The Edge Engineering team’s new approach focused on “operate what you build” (much like Amazon CTO Werner Vogel’s now famous “you build it, you run it” mentality), and put DevOps principles into action by having the team that develops a system also be responsible for operating and supporting that system in production.
Distributing this responsibility to each development team, rather than externalizing it, creates direct feedback loops and aligns incentives. Teams that feel operational pain are empowered to remediate the pain by changing their system design or code; they are responsible and accountable for both functions.
The challenge with this approach is that ownership of the full development life cycle created additional overhead for developers, and often required new skills to be learned. There was also a potential for burnout to occur as the responsibilities mounted upon individuals and teams. To mitigate these issues tooling can be harnessed that simplifies and automates associated development and operational requirements. Netflix have created centralised support teams — such as “Cloud Platform”, “Performance & Reliability Engineering” and “Engineering Tools” — that have the mission of developing a common (“Paved Road“) platform and tooling to solve problems that every development team has. Many of these tools have been released as open source as part of the Netflix OSS movement, such as the Spinnaker continuous delivery platform.

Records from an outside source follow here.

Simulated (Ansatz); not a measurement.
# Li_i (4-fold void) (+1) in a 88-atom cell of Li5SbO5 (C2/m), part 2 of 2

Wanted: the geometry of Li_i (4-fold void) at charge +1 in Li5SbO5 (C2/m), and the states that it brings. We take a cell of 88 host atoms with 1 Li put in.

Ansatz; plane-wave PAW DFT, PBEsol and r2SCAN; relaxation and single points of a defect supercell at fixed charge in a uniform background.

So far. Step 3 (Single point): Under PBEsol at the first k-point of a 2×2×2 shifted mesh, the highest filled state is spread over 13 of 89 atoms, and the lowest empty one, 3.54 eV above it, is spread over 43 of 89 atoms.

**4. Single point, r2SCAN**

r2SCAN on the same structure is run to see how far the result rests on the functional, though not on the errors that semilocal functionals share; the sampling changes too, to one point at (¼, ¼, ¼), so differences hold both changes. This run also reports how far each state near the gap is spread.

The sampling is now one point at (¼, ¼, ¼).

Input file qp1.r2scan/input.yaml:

Combining the change in mindset and the creation of common infrastructure and tooling led to the creation of “Full Cycle Developers”. Full cycle developers are expected to be knowledgeable and effective in all areas of the software life cycle. Moving to a full cycle developer model requires a mindset shift; a full cycle developer thinks and acts like a software engineer (SWE), software development engineer in test (SDET), and site reliability engineer (SRE). Not all developers arrive at Netflix with the relevant skill set, and accordingly extensive training is provided. In addition, the blog post discusses that not all developers want to work like this, and there are opportunities within Netflix for more specialised roles.
The empowered full cycle developer (image from The Netflix Tech Blog)
The blog post cautions that to apply this model outside of Netflix, adaptations will most likely be necessary. This push to prevent cargo-culting and blind copying of practices from the popular “software unicorns” is echoed by industry thought leaders like Gareth Rushgrove, and was captured in his 2016 presentation “Two Sides of Google Infrastructure for Everyone Else“. As discussed by Matthew Skelton and (InfoQ editor) Manuel Pais on the “DevOps Team Topologies” website, there are a wide range of approaches and organisational structures that have been created to solve development and operations requirements.
For organisations looking to embrace a full cycle approach, the Netflix blog authors suggest starting with an analysis of the potential value and associated costs, followed by the mindset-shift. There is much associated information available on the Netflix blog, and the web in general, and there also exists open source and SaaS solutions for platforms and tooling that can meet many companies needs. An important word of concluding advice focuses on embracing simplicity: “Evaluate what you need and be mindful of bringing in the least complexity necessary.”